The rule that Judicial Review is a remedy of last resort is well known.  Hence a Claimant should use and exhaust alternative remedies, if available, before asking the court to rule on the lawfulness of the actions of the public body.  This rule was explained in R (Cowl) v Plymouth City Council [2001] EWCA Civ 1935, and was recently affirmed in R (Zahid) v The University Of Manchester [2017] EWHC 188 (Admin).  In Cowl Lord Woolf observed that:

“The courts should not permit, except for good reason, proceedings for judicial review to proceed if a significant part of the issues between the parties could be resolved outside the litigation process”

Mr Justice Butcher used this approach to deny the Claimants any costs in the present case, even though they had “succeeded” in that, during the course of the proceedings, the CCG had agreed that the original care package should be substantially increased.

The message from this case is that Claimant solicitors should be wary of commencing Judicial Review proceedings to challenge NHS decision making where the NHS Complaints Procedure has not been used.  It will usually only be appropriate to commence such proceedings where the NHS Complaints Procedure has failed to resolve any disputes and thus the unlawful decision remains in place.  That rule is especially likely to apply if the underlying dispute is about the adequacy of a care package.

That raises the linked problem about “time” under CPR 54.5, because a Claimant who uses the NHS Complaints Procedures may have to ask the court to extend time from the original decision.  However Zahid is authority that, in such a case, time should be extended so that a Claimant who attempts (unsuccessfully) to resolve matters using an alternative remedy or ADR process should not be penalised.
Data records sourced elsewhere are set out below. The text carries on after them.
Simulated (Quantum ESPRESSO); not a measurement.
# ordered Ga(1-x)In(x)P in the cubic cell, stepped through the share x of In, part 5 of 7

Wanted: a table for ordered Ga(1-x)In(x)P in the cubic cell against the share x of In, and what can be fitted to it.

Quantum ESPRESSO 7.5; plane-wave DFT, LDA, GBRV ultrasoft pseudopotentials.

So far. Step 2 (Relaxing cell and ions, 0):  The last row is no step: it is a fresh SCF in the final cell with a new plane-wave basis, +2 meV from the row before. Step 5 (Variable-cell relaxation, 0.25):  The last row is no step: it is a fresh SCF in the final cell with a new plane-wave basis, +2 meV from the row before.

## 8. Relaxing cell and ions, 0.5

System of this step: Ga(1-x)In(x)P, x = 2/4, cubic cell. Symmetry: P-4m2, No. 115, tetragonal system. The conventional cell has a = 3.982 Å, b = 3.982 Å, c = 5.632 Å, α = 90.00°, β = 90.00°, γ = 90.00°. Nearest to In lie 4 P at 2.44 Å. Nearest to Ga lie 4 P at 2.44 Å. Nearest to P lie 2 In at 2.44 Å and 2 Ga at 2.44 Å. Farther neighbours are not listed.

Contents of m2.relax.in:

The issues which remain unresolved by this line of cases include problems arising from the management of an interim position (since interim relief is only available once proceedings are issued) and what a Claimant should do if the NHS body unduly delay the resolution of the NHS Complaints procedure.  Both of those involve intensely fact sensitive issues but it is possible to envisage cases where Judicial Review proceedings may be defensible despite the fact that the NHS Complaints procedure has not come to a final decision.

This issue arose in the case of R (LD) v NHS Havering CCG.  David Lock QC acted for the CCG, instructed by Sam Lindsay of Mills & Reeve.  There is no transcript of the judgment.